Peace talks have been front and centre of Cypriot news as negotiations between the Republic and the North reach higher levels than ever before. Away from politics, the preservation of cultural heritage island-wide is receiving much-needed attention, while the prospect of exploratory drilling on the island's offshore gas reserves is both a cause for economic optimism and a major divisive issue on the road to peace.

Road Blocks on the Way to Reunification

Since its division in 1974, talks to reunite Cyprus have taken place sporadically with little success. In April 2015, Mustafa Akinci came to power in the North on a proreunification platform, reigniting hope on both sides for the revival of talks and in May, leader-led, direct negotiations between the Republic's president Nicos Anastasiades and Akinci began.

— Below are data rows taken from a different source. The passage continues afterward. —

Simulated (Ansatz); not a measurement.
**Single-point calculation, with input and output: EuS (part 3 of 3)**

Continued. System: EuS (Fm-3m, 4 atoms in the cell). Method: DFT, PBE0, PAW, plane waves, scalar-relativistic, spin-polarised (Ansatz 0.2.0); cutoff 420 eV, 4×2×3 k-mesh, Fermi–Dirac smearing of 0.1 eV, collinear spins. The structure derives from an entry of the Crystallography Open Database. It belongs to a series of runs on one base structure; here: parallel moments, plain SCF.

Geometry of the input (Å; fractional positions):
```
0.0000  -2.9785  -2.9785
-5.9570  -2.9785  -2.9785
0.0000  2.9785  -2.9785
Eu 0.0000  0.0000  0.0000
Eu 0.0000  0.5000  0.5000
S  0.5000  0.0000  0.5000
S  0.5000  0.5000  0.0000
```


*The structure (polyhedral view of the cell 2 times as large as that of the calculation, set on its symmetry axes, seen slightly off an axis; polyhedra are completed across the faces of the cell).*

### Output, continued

Through 2015 and 2016, talks (assisted by UN Special Adviser Espen Barth Eide) between the two leaders continued with remarkable commitment from both sides to follow on despite failures to agree on several complicated issues. In November 2016, the two leaders met in Switzerland for a historic meeting where, for the first time, maps of potential territorial boundaries were presented and debated. Twenty months of talks culminated in January 2017's Geneva summit when Anastasiades and Akinci were joined by representatives of Cyprus' three guarantor powers – Greece, Turkey and Great Britain – to attempt to hammer out a final solution. Ultimately no deal was reached although both sides pledged to continue discussions and a new summit was tabled for spring 2017.

Unfortunately in February 2017 talks broke down after the Republic's parliament voted to pass a bill on establishing a new annual commemoration for the 1950 enosis (union with Greece) referendum. Although negotiations recommenced in April, in the background disagreements flared over the Republic going ahead with its hydrocarbon exploration program without first putting a plan in place to equitably share gas-reserve profits, along with rhetoric from both sides about the others' commitment to a deal. Despite this, both sides signalled their willingness to work towards a new summit in June.

By late May though, talks had stalled again with Anastasiades and Akinci disagreeing on the agenda that negotiations at the tabled new summit in Switzerland should follow. The deadlock was only broken when the two leaders met with UN Secretary General Antonio Guterres in early June resulting in the announcement of the new Conference on Cyprus to be held at the Swiss ski-resort of Crans-Montana on 28 June. Whether this second historic summit manages to produce a comprehensive settlement ending more than 40 years of impasse, or yet again ends in a stalemate, remains to be seen.

Peace Building: One Brick at a Time

Away from the quagmire of the political negotiation table, many normal Cypriots are making their own efforts to promote peace. The most significant example is the Technical Committee on Cultural Heritage (www.cy.undp.org), a bicommunal committee dedicated to restoring culturally significant monuments island-wide. Led by Greek Cypriot Takis Hadjidemetriou and Turkish Cypriot Ali Tuncay, the committee has restored 18 monuments across the island since its establishment in 2008, including Apostolos Andreas Monastery on the Karpas Peninsula, two mosques and two churches in the Pafos district and Famagusta's Othello Tower. The work, which uses joint teams of builders, engineers and architects from both the Greek Cypriot and Turkish Cypriot communities, has been rightfully praised internationally for its role in confidence-building between the two sides. In 2015 Hadjidemetriou and Tuncay jointly won the European Parliament's Citizen Prize for their leadership of the committee.

Resource Issues

In the Republic of Cyprus optimism remains high for possible future revenues produced from oil and gas deposits offshore. The Republic is negotiating with energy consortiums to commence exploratory drilling in the waters off Cyprus in the near future. However, tensions regarding the sharing of potential offshore energy-resource revenues are both a major factor in spurring on reunification negotiation efforts and a major stumbling block.

In the North, the opening of the Northern Cyprus Water Supply Project in 2015 looks like it has finally solved (at least, in the short term) the North's water-scarcity woes. The project supplies the North with water from Turkey, via an undersea pipeline, not only fixing Northern Cyprus' water-shortage issues but also, it is hoped, boosting the economy by providing agricultural irrigation. In an area long plagued by lack of development due to its isolation on the world stage, the project is seen as a sign of economic improvement. But the pipeline's opening was not without controversy, with disagreements between Northern Cyprus and Turkey about management of water distribution.